Calves and ‘cries of anguish’: why Joaquin Phoenix decried the dairy industry

The best actor Oscar winner gave a speech about humanity’s treatment of cows, shining a light on the harsher realities of milk production

The dairy industry used to get a free pass, even from many animal rights campaigners. But with the mainstream emergence of veganism, more people are becoming aware of practices that are normal in milk production. Now, they are even talking about it at the Oscars.

In his acceptance speech for the best actor award, Joaquin Phoenix spoke of our “egocentric world view” and how we “plunder” the natural world for its resources. Turning to dairy, he said: “We feel entitled to artificially inseminate a cow and steal her baby, even though her cries of anguish are unmistakeable. Then we take her milk that’s intended for her calf and we put it in our coffee and our cereal.”

The reality of dairy farming can be shocking for people who have always assumed milking a cow is harmless. From the age of 15 months, female cows are artificially inseminated with semen drawn mechanically from a bull. Once born, the calf will usually be taken away within 36 hours. This is so farmers can take the milk the mothers are making. Experts say that a strong bond is formed quickly after birth and the separation is traumatising for both cow and calf.

If the calf is male, he will be considered a byproduct and either killed immediately or sold on to be raised as veal, which postpones his death for a few months. If it’s female, she will follow her mother in the cycle of forced pregnancies until she is too old to carry on, after which she will be killed.

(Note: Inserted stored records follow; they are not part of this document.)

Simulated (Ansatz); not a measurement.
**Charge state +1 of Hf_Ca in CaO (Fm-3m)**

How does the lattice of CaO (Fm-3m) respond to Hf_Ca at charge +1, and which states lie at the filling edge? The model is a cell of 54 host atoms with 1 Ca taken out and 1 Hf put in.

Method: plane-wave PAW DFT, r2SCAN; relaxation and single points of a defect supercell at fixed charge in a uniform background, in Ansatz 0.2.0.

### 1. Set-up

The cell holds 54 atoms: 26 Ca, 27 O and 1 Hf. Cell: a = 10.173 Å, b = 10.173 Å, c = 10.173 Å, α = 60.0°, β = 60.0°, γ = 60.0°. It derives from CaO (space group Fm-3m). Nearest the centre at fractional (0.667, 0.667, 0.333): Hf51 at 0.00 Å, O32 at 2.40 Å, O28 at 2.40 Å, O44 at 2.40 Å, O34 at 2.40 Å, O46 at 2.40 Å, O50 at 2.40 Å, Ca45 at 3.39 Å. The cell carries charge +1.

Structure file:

The rise of veganism is hitting dairy bosses hard. Sales of plant-based milks are soaring. Last year it was revealed that almost a quarter of Britons are consuming non-dairy milk alternatives. Meanwhile, the average person’s milk consumption in the UK has fallen by 50% since the 50s.

Phoenix linked the oppression of animals with the oppression of humans. The “cries of anguish” from mother cows are finally being heard.